The risks we take each time we mount a bike are not ones to be taken lightly. It seems that with a quick scan on the various forums or news outlets, a mile long list of tragedy and heartache due to injuries or death can make even the most dedicated rider reconsider loading up and heading to the track. This year has been a cruel one, with the loss of Jeff Kargola, Nathan Woods, Josh Lichtle, and now Jim McNeil.
McNeil’s passing, the result of a practice crash while warming up for demonstration that was to take place prior to NASCAR’s event Sunday at Texas Motor Speedway, sent shock waves through not only the MX industry but the entire sporting world. It comes after a tumultuous spell of weeks marred by loss for motorsports, starting with IRL’s Dan Weldon, Lucas Oil Off Road racer Rick Huseman, and Michael Byrne’s mechanic Nick Hoffman (all unrelated incidents) deaths on October 16th, followed by the violent death of Moto GP’s flamboyant Italian rider Marco Simoncelli just weeks later. Questions of safety and risk versus reward flood in from both fans and the “outside world,” people exposed to the feature by a media organization that runs the headline due to its contrast to a typical sport related story. Disrespectful comments, while few and far between, stand out among the condolences and grab one’s attention. Others, calling for the ban or interference of said activities from governing bodies are common, but are quickly brushed aside. The remarks from those that indulge in the activity being questioned are the only ones to hold any clot in the conversation.

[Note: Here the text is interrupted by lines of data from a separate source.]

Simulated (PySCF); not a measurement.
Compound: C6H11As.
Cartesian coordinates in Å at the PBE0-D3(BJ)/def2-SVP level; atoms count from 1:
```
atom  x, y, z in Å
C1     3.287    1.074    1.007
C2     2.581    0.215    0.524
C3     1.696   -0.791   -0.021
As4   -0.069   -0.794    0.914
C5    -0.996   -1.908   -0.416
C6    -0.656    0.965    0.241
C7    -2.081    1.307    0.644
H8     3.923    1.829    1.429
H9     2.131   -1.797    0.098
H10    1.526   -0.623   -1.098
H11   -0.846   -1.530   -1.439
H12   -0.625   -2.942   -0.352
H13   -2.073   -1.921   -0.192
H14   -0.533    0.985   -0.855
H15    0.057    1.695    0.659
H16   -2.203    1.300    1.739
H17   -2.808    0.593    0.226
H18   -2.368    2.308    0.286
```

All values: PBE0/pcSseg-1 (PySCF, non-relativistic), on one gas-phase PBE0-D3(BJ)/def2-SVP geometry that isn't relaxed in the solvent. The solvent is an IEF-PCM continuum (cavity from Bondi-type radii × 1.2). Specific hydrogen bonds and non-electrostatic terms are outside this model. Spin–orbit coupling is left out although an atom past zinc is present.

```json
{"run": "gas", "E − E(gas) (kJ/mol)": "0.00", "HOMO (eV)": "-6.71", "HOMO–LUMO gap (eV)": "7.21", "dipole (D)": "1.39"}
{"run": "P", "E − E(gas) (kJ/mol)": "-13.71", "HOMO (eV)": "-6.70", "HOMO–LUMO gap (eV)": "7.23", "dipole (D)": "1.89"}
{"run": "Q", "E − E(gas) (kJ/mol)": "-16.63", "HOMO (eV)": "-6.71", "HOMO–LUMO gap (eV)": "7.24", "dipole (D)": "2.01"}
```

While three of the five incidents mentioned stem from an accident while partaking in one’s chosen sport, it does little to ease the shock and dismay when individuals are taken away in the prime of their careers. It is a known and accepted fact that nearly any motorsport has a higher probability of catastrophe in relation to a traditional sport such as baseball, as flying around a track at break-neck speeds or launching thirty feet into the air are acts that man and body were not intended for. But that is what makes the feat enticing. The push for progression is never ending, but it comes at a cost. The question of “How much more does freestyle motocross have left to grow before it plateaus?” is widely asked, and prospects of what the future holds frightens many of the current top professional riders. When the sport started, the idea of a back flip seemed impossible, but now variations and even double back flips are commonplace. As long as we have eager, young riders willing to risk it all for fame and accomplishment, the magnitude and difficulty of the tricks will continue to grow.
McNeil had been part of the sport for many years. Time spent on various tours, including the early IFMA contest circuit, the Nuclear Cowboyz, and his role on the Boost Mobile freestylemx.com team exposed him to a wide audience, his hard working and friendly personality easily made him a fan favorite. Video parts, such as “On The Pipe 5” showed his prowess and extensive caliber of tricks, a skill that many “ramp tramps” fail to possess. Close friend Cory Stem was quick to respond to our inquiry on Jim as a person, saying, “A lot of riders can come off looking boring and robotic, and some riders have no style. But Jim always had it. He was unique, with his style on the bike and off the bike. He was always the life of the locker room or the bus, no matter where we were. Sometimes I wonder if he came to ride his bike or if he rode because he could hang out with his buddies and have a good time.” The overwhelming support from the motorsports community for a rider who was not a household name comes as little surprise, as it seemed that every rider and racer mentioned McNeil on the social networking site Twitter after they heard word of his crash and passing. “That lends itself to how he was off the bike,” says Stem. “Not just freestyle guys, but people from every motorsport. Guys in the off road community and drifting, because he put together some bad-ass little cars, he crossed all lines.” The mention of a long time friend and neighbor that surprises Stem the most is from racing legend Mario Andretti. “That right there amazes me. He is gone, and he is amazing me still.”
A memorial will soon be announced in honor of Jim McNeil, and we will post details as they become available. Thank you to Cory Stem for his time, and our condolences to Jim McNeil’s family and friends. Stay safe.